Sunday, February 8, 2009

R-J Not Immune To Vegas' or Media's Economic Misery

It's no secret that both Las Vegas and the media at large are suffering acutely in this recession. But while the Review-Journal reports regularly on the latest firings and cutbacks in the broadcast media in this city, they do not report on their own fiscal woes.

Turns out, the R-J has recently informed its employees that there will be no more matching of the 401(k), is forcing employees to take accumulated vacation time and is asking some folks to take a few days off without pay. So far, no newsroom-wide cuts of a similar nature seem to have occurred at the Las Vegas Sun, although unsurprisingly some positions have been left vacant.

These are certainly not unusual moves. Employees at the Gannett media chain,
the nation’s largest newspaper publisher, have been forced to take a week off unpaid. The Orange County Register has laid off 210 people. The New York Times has had buyouts and sold 6.4 percent of the company to a Mexican billionaire to stay afloat. NPR cut a bunch of folks and ended several shows, including Weekend America and Day To Day, the loss of which Miles particularly grieves. There's even a depressing but riveting Twitter feed called The Media Is Dying.

So there's no aspersions to be cast here. The R-J folks are clearly trying to do what they can in a terrible climate to avoid having to lay anyone off.
They echo, in fact, some decisions made last week by Wynn Resorts. I hope they can. The newspaper was already pathetically understaffed in the first place. Maybe that will turn out to be fortunate in this extraordinary economic moment.

1 comments:

Anonymous said...

Oh thank heavens Weekend America is going away. "Almost news, almost informative, but not really" is a bad format.
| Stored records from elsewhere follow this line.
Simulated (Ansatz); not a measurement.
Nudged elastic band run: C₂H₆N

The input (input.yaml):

@themediaisdying has a Canadian twin at @canmedialayoffs. Though even the mighty BBC is cutting back it's expenses (though some might say simply pulling away from excesses and risks they shouldn't have been taking in the first place), it seems like the only companies that aren't seeing doom and gloom all over are the taxpayer-funded state broadcasters who exist as a public service.

Gee, maybe someday somebody in this country will notice that.